I’ll just leave this here
That monologue that Jobs is giving there has extremely little overlap with the current situation.
1. Operations and engineering isn't "sales and market"
Apple has no monopoly control of the VR/AR market at all.
It is the engineers and executives that are trying to actually ship a product. It is the concept-no-engineering folks that are stifling the product release.
2. Steve also famously said
"...
Steve Jobs famously said; “Real artists ship”. He was referring to the fact that everyone has ideas, but real artists deliver on them or ship them, as he put it. ..."
Real artists ship! Find out who said this and the meaning behind it. The answer may surprise you.
www.creativethinkinghub.com
The industrial design team wants to kneecap the AR/VR headset because they don't have tech to make a AR only lightweight product. That would have been like don't ship the iPhone because we haven't finished the design on the iPad yet. It is two substantively different products (yes there is overlap (both will likely lean heaving on the AR aspects) , but also not). Holding up one for the other is a head scratcher.
Reportedly the industrial design of the AR/VR headset isn't the biggest problem issue. That the industrial design team is pointing at another different product only reinforces that. Supposedly software is a bigger problem. And that isn't really going to get fixed well in a super-duper secret Apple lab. Engaging more developers and users will expose and resolve issues better than even more secrecy for multiple more years.
The initial iPhone didn't really even have an app store (not anything like it is today). More time in the super-secret Apple lab wouldn't fix that. That's why ship product .. so can iterate in the 'daylight'.

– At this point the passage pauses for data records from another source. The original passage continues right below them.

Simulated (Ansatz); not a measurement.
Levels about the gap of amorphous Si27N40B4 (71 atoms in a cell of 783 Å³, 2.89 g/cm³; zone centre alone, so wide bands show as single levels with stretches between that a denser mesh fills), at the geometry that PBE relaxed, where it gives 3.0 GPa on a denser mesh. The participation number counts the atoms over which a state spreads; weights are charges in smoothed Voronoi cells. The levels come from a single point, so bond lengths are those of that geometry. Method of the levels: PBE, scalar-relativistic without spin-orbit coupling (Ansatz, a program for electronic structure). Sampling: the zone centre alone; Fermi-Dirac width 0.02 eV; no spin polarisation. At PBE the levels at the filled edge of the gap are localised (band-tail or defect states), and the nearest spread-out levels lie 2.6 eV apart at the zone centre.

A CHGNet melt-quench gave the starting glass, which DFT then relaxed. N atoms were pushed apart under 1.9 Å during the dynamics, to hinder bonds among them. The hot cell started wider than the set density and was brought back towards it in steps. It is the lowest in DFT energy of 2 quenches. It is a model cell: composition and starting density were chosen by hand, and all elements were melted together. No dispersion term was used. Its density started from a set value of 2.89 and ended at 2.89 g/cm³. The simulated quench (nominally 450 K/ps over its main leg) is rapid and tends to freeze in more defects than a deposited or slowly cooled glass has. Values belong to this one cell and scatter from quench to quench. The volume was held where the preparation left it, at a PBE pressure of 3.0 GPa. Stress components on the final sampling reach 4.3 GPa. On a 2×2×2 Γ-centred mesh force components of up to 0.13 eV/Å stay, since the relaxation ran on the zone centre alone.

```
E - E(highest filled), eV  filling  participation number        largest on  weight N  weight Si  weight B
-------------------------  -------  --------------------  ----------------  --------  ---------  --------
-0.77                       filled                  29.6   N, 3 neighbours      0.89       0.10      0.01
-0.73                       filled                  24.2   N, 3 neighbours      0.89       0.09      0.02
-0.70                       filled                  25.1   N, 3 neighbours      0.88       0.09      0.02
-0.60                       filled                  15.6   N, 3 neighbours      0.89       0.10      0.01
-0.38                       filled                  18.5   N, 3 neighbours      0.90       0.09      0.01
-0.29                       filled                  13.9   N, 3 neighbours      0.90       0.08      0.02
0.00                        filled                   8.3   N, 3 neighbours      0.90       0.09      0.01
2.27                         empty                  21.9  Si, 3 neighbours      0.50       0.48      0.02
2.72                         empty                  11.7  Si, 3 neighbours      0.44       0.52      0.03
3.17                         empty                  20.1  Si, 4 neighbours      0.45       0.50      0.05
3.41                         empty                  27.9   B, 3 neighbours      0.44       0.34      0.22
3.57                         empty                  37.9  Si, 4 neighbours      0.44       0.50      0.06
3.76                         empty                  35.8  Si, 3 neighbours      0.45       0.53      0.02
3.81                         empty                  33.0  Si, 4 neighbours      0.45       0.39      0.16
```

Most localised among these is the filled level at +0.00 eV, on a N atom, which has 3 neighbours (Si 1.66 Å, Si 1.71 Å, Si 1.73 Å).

Apple's strict policy not talking about unreleased products has as implicit premise that "great artists ship" .. that they will at some point push the product out so that can talk to larger/broader groups of folks about what they are working on.
3. The "monopoly power corrupts , absolutely" from the monologue is likely more so applicable the Industrial design folks, than it is the rest of the company
Six years .... they have had enough time to figure things out how to balance the available tech to the industrial design artificial constraints. One problem here is that there is industrial design to make some adjustments to the tech constraints as oppose to it just being a one way street where they are never told 'No'.
Better tech to make the AR only lightweight glasses even lighter will always be "just around the next corner". This is more a trendline of the never ending design process that doesn't have to ship mentality. Every year stay buried in the lab tinkering with the design , never having to ship.
The 'thinness politburo' from industrial got the MBP laptops the dubious butterfly keyboard that took
YEARS to unwind.
And Ive in charge of Human Computer Interface created at least as many HCI regressions and any steps forward.
The style over substantive Gold Watches... a doomed dead end product that should have been as obviious as a turd in a punchbowl . that Watch didn't need that all to be a better product that was useful to a broader set of folks.
Apple car with no steering wheel or operator controls ... just completely bonehead dumb if actually want to ship a product in a reasonable about of time. ( as oppose to create a lab only product can just play with in the lab for next 7 years. )
There is a slippery slope tension between Industrial design coming up with 'insane constraints" that engineering has to stretch to come up for solutions for and just coming up with "insane constraints" so the design process is as long and as expensive as possible for 'job security'.
Reportedly Ive killed off any AR/VR headset that was tethered in any way. There are upsides to having free movement without dragging behind a cable to another unit and forced to operate in a fixed radius. But if get to the point that the tech allows to put the headset and battery on a person , it is time to 'ship'.
4. The only area where Apple has some semblance of a monopoly is USA smartphone sales. The AR/VR headsets would broaden Apple's product coverage. They are not a direct substitutable good for the iPhone. $700-1200 iPhone and $2000-3000 headset ... those are not in any way highly overlapping user bases. The price points are widely different.
This whole point of working harder trying to
diversify Apple's base of product lines runs completely contrary of the extremely complacent (don't really need any new products ) attitude that Xerox had.
Neither the AR/VR or lightweight AR headset are going to get rid of the iPhone any more than the the cellular Watch did.